These “Four Questions of Mental Health” are from JF&CS Chaverim Shel Shalom Haggadah. Chaverim Shel Shalom is a social group for Jewish adults living with psychiatric conditions.
What is oppressing us? Is it self-imposed, such as a lack of achievement, or externally imposed, such as parents or political current events that are out of our control, or both of these things together?
How can this seder help us and heal us?
How can we take care of ourselves and maintain a positive cycle?
If we were really serious about our healing, why don’t we tell the story of our deliverance every night, not just on Passover?
On this seder night, we recognize that, as Jews with psychiatric conditions, we have a great deal to teach our community. Because we know about the unpredictability and pain of having a chronic illness, we are compassionate toward others. Because we know what it is to be labeled as “different” and “defective” by those who don’t even know us as human beings, we are the contemporary embodiment of all Jewish history. Because we have experienced oppression and persecution firsthand, we each feel that we, personally, are struggling to leave Egypt behind us every day. In this way, we are mindful of that way we pray each morning, “Moses said to the people: remember this day, in which you came out of Egypt, out of a house of slavery; for by a strong hand Adonai brought you out of this place; no leavened bread shall be eaten.”

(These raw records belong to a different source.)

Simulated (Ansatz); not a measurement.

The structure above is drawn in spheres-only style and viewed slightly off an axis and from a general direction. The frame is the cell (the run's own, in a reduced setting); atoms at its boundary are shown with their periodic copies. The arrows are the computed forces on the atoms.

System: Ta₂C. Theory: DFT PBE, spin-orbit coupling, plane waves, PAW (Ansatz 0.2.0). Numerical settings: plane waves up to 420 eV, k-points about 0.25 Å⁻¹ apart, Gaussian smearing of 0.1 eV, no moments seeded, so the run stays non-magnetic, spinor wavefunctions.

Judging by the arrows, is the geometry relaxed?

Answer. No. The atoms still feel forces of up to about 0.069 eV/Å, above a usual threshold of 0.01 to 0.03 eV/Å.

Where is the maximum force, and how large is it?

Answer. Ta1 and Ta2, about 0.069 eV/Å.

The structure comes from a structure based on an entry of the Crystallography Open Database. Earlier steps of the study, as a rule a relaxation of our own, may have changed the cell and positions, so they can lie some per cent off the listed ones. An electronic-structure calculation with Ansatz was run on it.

Because we have learned from each other and from sensitive caregivers about how to care for ourselves, we respond to the needs of others who are less fortunate than we are who don’t know how to articulate their suffering.
Thousands of years ago, our ancestors were enslaved by the Egyptians. Today some of us find ourselves enslaved by the chains that bind our minds and our emotions. As we sit around the seder table with family and friends, sharing the story of our ancestors, we can be healed to some extent through our communal spirituality.